The name specification of protocol, rpc, view:
The project name, the service name, the namespace name of the (protocol, rpc, and view), the name of the (protocol, rpc, and view).
For example, the MyGlobalView defined in the previous content is named as example.ExampleServer.share.MyGlobalView.
In particularly, there is the namespace example.ExampleServer.states in the gen directory, and all the generated source codes corresponding to the state element referred by the service via manager element in this namespace. The outermost namespace of the project could not be named as states to avoid the confusion, or there is error reported during generating.
The name specification of the bean, monitorset:
The project name, the namespace name of the (bean,monitorset), the name of the (bean,monitorset).
For example, the MyBean defined in the previous content is named as example.share.MyBean.
Although the bean and the protocol, rpc and view together are defined in the namespace element of the xml, the reason that using the different name specification is that the bean could be referenced by the protocol, rpc and view in multiple services. It could help to reduce generating the duplicated source code.
To the monitorset, this name mode could be easily reflected to the expected jmx domain.

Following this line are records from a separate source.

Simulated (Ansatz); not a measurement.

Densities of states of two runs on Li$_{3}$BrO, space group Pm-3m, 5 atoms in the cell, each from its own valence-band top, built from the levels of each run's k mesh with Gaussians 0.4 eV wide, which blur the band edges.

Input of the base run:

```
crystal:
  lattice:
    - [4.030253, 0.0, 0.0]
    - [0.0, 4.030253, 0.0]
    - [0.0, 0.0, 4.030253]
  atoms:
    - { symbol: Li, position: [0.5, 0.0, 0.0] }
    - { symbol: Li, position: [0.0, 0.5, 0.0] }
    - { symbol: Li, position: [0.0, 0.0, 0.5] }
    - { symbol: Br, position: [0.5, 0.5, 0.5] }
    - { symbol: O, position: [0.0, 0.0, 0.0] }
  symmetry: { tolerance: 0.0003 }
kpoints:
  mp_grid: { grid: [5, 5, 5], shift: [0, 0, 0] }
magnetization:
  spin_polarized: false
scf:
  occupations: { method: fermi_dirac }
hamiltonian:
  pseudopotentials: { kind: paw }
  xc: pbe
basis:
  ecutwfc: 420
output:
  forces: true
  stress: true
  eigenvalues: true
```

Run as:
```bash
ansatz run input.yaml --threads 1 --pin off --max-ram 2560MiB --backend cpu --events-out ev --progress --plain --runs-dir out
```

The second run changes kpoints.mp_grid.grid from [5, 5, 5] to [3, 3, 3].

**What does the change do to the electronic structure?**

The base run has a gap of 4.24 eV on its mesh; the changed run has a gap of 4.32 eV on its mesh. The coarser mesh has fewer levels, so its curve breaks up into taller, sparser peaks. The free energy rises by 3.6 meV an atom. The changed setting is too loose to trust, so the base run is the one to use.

The name specification of the cbean, xbean, table:
The cbean is placed in the namespace of the cbean.
The xbean is placed in the namespace of the xbean.
The table in placed in the namespace of the table, and the table's name is revised as the initial upper case.
When using the cbean, xbean and table, do not import the corresponding namespace, but directly use xbean.MyXbean and table.Mytable. It is clear to figure out which component of the zdb is used by the code in order to conveniently maintain.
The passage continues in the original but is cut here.